Mar 24 2012
Lately I’ve been talking about a few of the more popular pagodas in Saigon. All of these temples are revered places of worship where people actively go to pray and ask for guidance. Each one has had something unique: turtles, incense, or being the oldest temple in town. One thing that they all have in common is that they are tied to a religion or a religious symbol; most pagodas are, which is why the Tomb of Le Van Duyet and its accompanying pagoda are so interesting.
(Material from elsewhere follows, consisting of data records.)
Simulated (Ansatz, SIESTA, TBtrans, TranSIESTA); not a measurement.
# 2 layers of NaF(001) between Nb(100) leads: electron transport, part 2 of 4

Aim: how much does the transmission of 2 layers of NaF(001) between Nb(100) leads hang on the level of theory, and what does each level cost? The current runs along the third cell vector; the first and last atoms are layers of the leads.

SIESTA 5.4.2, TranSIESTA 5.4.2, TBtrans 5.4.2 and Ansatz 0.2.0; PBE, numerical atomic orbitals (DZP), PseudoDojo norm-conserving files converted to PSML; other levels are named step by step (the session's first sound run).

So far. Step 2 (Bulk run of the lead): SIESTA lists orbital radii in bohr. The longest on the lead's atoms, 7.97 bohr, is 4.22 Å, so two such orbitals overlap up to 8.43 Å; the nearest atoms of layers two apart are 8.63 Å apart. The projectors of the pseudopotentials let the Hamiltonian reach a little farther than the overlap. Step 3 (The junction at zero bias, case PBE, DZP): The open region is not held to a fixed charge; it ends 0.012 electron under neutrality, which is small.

Situated on the corner of the busy intersection of Dinh Tien Hoang and Phan Dang Luu in Binh Thanh district, the Tomb of Le Van Duyet is an oasis away from the outside noise. The site is dedicated to Le Van Duyet, a man with a colourful history. He is most famous for his role in the development of Ho Chi Minh City in the early 1800s during his posting as viceroy of southern Vietnam, which he earned with his instrumental assistance in establishing the Nguyen Dynasty.
From his post, he stabilised the region and ushered in an era of prosperity and wealth. Since his death the residents of HCMC have worshiped him as a hero, although he was actually out of favour with the current government until 2008 due to his cooperation with the French. In fact, he has become so revered that he enjoys a god-like status and residents visit his tomb to pay their respects and to pray.
The complex itself is also quite interesting. The gate of the tomb was thought to be the symbol of the city, now unofficially belonging to the Ben Thanh market or the Bitexco Tower, and inside there are several old photos of Vietnamese people posing in front of the gate.
Walking through the gate leads you to a large, shaded courtyard. The centre of the area is dominated by a few large trees reputed to be hundreds of years old; some believe that they may be the oldest trees in the city.
In the back corner you will find the pagoda and the cement tomb. The pagoda is pretty standard. In the front and middle sections you will find large incense pots and other typical decorations, except there is a stuffed tiger in a glass case. At the rear you will find the golden shrine of Le Van Duyet flanked by disciples on either side. The pagoda looks fresh because it has been recently renovated; the whole site was in disrepair until the government changed their attitude in 2008 and gave the whole place a much-needed facelift.
Directly in front of the temple is Le Van Duyet’s tomb. He rests next to his wife — although he was a eunuch, he sitll had one — each in a large domed sarcophagus. In front of the tomb is an old carved stone that commemorates the deeds performed by Le Van Duyet during his life.
The tomb is certainly one of a kind in HCMC and is an interesting place to visit if for no other reason than to see how after hundreds of years, and multiple changes in rule, a folk hero is still worshipped for his good deeds. Plus you get to see an old city symbol, and maybe the oldest trees in town; not bad for one stop!